Dr Lalit Kumar Tyagi participated in the Capacity Building Conclave organised by the NFDB and he shares his impressions here.
Human resource development (HRD) is an essential component in the development of any sector and the fisheries sector is no exception. However, the role of HRD has not received its due attention in the fisheries sector. The sector is very complex and so are its HRD needs. Though there are several organizations undertaking various HRD activities to train and develop stakeholders at different levels in fisheries, these efforts are sporadic and hence lack a visible impetus to the growth of the sector. Realizing this, the National Fisheries Development Board (NFDB), Hyderabad, organised this meet where representatives from selected organizations (ICAR fisheries research institutes, Colleges of fisheries, State fisheries research & training institutes, state fisheries poly-techniques, selected KVKs) involved in the capability development activities in the fisheries sector were invited to participate.
Box 1: Fisheries Sector in India
Fisheries and aquaculture has become an important economic activity in the country. Its contribution not only to the food basket but also to the export earnings of the country has been acknowledged over the years. Fisheries has witnessed an impressive transformation from a traditional activity, to the one, based on well-developed and diversified infrastructure. India is blessed with rich inland, as well as, marine fishery resources.
Aquatic resources of the country include 8129 km of coastline; 2.02 million sq. km. of exclusive economic zone; 1,91,024 km of rivers and canals; 3.15 million ha of reservoirs; 2.35 million ha of ponds and tanks; 1.3 million hectares of oxbow lakes and derelict waters; 1.24 million ha of brackishwaters; 0.29 million ha of estuaries and 0.72 million hectares of upland lakes that could be utilized for aquaculture purposes.
The fish production in the country has shown a phenomenal increase during last five decades. The fisheries sector contributes to 1.07% of the GDP and 5.15% of the agricultural GDP. The total fish production of the country is 10.07 million metric tonnes, out of which 6.57 million metric tonnes is from the inland sector and 3.49 million metric tonnes is from the marine fisheries. Fishing in India employs over 14 million people. The country’s rich marine and inland water resources, fisheries and aquaculture offer an attractive and promising sector for employment, livelihood and food security. Fish products to the tune of over Rs 33,000 crores are exported from India to more than 75 countries, creating exportdriven employment opportunities in India and greater food security for the world.
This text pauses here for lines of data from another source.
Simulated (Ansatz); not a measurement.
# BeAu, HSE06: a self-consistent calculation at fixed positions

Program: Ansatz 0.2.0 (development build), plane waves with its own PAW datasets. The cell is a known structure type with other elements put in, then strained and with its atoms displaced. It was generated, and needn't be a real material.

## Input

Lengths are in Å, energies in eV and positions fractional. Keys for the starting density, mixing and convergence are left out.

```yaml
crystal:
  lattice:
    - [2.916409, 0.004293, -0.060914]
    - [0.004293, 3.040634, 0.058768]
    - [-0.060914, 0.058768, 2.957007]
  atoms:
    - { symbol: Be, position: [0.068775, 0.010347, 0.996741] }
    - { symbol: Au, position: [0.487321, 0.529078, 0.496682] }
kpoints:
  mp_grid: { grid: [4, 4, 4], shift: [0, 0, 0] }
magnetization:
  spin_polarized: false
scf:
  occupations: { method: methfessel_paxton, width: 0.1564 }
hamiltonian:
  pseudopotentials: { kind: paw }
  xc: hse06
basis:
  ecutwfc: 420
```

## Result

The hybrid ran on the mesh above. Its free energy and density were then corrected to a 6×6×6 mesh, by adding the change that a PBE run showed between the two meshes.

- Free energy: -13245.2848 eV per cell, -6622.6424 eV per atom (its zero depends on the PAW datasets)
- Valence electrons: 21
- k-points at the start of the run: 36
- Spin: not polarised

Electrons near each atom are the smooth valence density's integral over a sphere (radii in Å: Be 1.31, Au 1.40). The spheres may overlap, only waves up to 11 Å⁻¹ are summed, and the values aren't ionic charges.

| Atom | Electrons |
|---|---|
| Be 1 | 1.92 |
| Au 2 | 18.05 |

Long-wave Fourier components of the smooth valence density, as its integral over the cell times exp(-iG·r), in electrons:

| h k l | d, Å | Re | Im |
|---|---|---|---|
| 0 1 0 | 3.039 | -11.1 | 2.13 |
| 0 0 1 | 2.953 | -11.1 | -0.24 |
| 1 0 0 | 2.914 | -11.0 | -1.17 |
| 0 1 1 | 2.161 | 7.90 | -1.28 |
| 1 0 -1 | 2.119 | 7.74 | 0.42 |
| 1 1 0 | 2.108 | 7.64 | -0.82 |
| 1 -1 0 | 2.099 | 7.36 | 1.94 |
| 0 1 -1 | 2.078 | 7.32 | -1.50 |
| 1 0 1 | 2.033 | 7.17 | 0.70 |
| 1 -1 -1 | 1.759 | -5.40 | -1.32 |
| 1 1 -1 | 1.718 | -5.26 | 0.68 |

The programme began with a very brief opening welcome remark from the Senior Consultants, (HRD), NFDB Hyderabad, Shri R. Suresh and Mrs. S. Glory Swarupa and an introduction by the participants. This was followed by very crisp and focused opening remarks by Shri K.N. Kumar, IAS, Chief Executive, NFDB, Hyderabad. He explained the purpose of the meet and informed about NFDB’s plans to focus on supporting and strengthening HRD activities of the sector in a big way.
World Food Prize laureate Dr. M.V. Gupta (Former Assistant Director General, WorldFish, Penang, Malaysia), a globally recognized expert in aquaculture development was the invited guest on this occasion. He pointed to the different activities performed by Indian fishery sector and other countries and its development and emphasized upon catering to need-based training requirements of various stakeholders in the fisheries sector. He also called for greater focus on off campus/on-site training delivery to the needy stakeholders, instead of headquarter-based trainings which are mainly conducted by the organizations.
Box 2: Fisheries Research and Development
During the past decades, the Indian fisheries and aquaculture has witnessed technological developments in several aspects of craft and fish farming methods. Creation of institutional support and required harvest and post-harvest infrastructure has been receiving due attention of the central and state governments. A host of research and development institutions mainly under the Indian Council of Agricultural Research, central government and state governments are catering to various R&D needs of the sector. All this has led to a steady growth of the sector. The sector is, however, yet to realize its true potential. Therefore, the central government has envisaged to intensify efforts and investments in the sector in the form of ‘blue revolution’. The future development of fisheries and aquaculture depends on the adoption of new and innovative production technologies, management and efficient utilization of unused or underutilized water resources and proper market tie-ups. The blue revolution envisages transformation of the fisheries sector with increased investment, better training and capacity development of stakeholders, effective transfer of relevant technologies and development of infrastructure on the lines of green revolution and white revolution which transformed India’s agriculture and dairy sectors, respectively.
It was followed by 10-15 min presentation by each participant on ongoing training/capacity building/outreach activities, technical strengths, area of specialization and the action plan for innovative capability development programmes for stakeholders in fisheries sector. Each presentation was followed by discussion. In the evening, another invited guest Dr. S.D. Tripathi, (Former Director and Vice-Chancellor, ICAR-CIFE, Mumbai), another globally recognized aquaculture expert shared his thoughts on the importance of HRD to the sector and suggested a few areas of concern. He emphasized on the importance of indigenous species and its culture systems. He opined that training programmes be customized to the requirement of farmers for the benefit of their livelihood.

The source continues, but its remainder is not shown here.